The cases of George Floyd, Vincent Chin, Trayvon Martin, Breonna Taylor, and recent murders, including the recent victims of the Atlanta spa shootings and Minnesota motirist Duante Wright , all lie along a spectrum of American xenophbia, discrimination, and racism. In other words, they are all connected by America’s harmful ideal of racial supremacy. When the assailants are white, it’s easy to create marches and rallies around a common enemy. But what if the assailant is also a person of color? Such is explored in Ursula Liang’s documentary, Down a Dark Stairwell, which makes its PBS debut today in both English and Chinese.

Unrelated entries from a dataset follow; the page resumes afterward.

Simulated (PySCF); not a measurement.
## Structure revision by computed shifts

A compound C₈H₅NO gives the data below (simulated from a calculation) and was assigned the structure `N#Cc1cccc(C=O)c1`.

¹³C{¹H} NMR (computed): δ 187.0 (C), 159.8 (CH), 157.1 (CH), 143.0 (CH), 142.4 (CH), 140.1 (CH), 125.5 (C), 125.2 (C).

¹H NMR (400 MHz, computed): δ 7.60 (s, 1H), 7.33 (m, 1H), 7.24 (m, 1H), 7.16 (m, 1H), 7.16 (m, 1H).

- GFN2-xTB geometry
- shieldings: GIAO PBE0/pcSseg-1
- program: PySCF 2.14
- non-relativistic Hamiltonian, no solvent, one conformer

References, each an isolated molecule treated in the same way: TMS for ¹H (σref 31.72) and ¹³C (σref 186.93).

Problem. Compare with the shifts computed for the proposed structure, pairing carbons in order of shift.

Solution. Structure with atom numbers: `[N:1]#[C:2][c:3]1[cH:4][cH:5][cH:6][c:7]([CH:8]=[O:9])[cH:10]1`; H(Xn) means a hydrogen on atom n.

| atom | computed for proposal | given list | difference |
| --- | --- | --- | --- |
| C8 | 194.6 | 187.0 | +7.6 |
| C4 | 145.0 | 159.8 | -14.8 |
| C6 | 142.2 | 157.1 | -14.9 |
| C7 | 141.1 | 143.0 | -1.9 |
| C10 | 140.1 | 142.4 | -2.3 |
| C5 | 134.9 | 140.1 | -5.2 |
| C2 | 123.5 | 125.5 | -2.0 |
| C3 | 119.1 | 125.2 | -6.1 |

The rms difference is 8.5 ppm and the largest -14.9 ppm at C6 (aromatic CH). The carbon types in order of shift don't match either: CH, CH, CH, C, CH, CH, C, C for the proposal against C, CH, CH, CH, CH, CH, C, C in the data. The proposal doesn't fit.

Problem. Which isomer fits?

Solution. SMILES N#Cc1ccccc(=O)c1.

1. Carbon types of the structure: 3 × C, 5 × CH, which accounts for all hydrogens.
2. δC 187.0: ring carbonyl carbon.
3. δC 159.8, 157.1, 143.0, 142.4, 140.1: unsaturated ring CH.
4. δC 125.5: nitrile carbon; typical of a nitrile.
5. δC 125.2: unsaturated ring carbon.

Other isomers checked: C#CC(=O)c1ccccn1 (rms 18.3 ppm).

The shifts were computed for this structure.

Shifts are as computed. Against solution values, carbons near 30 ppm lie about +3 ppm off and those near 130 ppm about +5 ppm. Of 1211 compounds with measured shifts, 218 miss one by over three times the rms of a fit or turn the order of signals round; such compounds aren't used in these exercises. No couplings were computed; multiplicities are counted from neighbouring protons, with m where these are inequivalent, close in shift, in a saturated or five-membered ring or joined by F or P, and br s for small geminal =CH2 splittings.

The documentary focuses on Akai Gurley, who was murdered by New York police officer Peter Liang (no relation to Ursula). If you followed the case when it played out in real-time between 2014-2016, you would have seen two sides of New York’s minority community playing out a battle regarding wedge politics, police brutality, and the existential fight over what it means to be an American.
According to the official description:
Down a Dark Stairwell chronicles the tragic shooting in Brooklyn of Akai Gurley, an innocent Black man, and the trial of the Chinese American police officer, Peter Liang, who pulled the trigger, casting a powerful light on the experiences of two marginalized communities thrust into an uneven criminal justice system together.
With America reeling at the time from the killings of Eric Garner and Michael Brown, and activists nationwide calling for police reform, Gurley’s death further inflamed the residents of New York City. Cries of police brutality rang out in protest over a pronounced pattern of police officers, mostly white, avoiding criminal prosecution. Officer Liang, however, was convicted of second-degree manslaughter, making him the first NYPD officer in over a decade to hear a guilty verdict in such a case. This triggered a fresh wave of debate, including protests across New York City in support of Liang, with activists speaking out against the unjust treatment of Asian Americans and racial imbalances in the criminal justice system, calling into question whether his conviction was offered up in part to quell larger national unrest.
Filmed as these events unfolded, and featuring interviews with Akai Gurley’s family and loved ones, local community members, and activists and organizers within the Asian American and African American communities, Down a Dark Stairwell offers a gripping, intimate look at the painful aftermath of Gurley’s death.
So, aside from the obvious, why is this an important film for these times? Because, as the fight for Asian American civil rights heats up, it’s worth learning how the current fight connects with the decades-long fight African-Americans have had being recognized as Americans, too. While the stereotype of the “perpetual foreigner” is something Asian-Americans must contend with, Black people also face a different type of “foreigner” status. However, we are generally seen as people who belong to one one and nothing, therefore we become fodder for the American experiment.
With Gurley becoming a symbol of America’s perpetual hatred of the Black body, and Peter becoming a symbol of Asian-Americans’ desire to belong, the case brings to mind the various ways in which both communities have hurt each other through repeating the stereotyping, discrimination and racism that is levied against them by society at large at each other.
PBS’ groundbreaking decision to create a Chinese-language version of the film can help educate Chinese-Americans living here who might not speak English within their community, particularly older Chinese-Americans. But it also can engage Chinese viewers abroad, viewers who might have internalized America’s racist ideas about Blackness or might not know America’s full history with racial trauma. By creating a version of the documentary that engages viewers all over the world, Down a Dark Stairwell can take a tragic moment in American history and create conversation and action that will hopefully take us one step closer towards racial violence being a thing of the past.
Down a Dark Stairwell will air tonight (April 12) on PBS and the PBS Video app as part of the network’s Independent Lens series.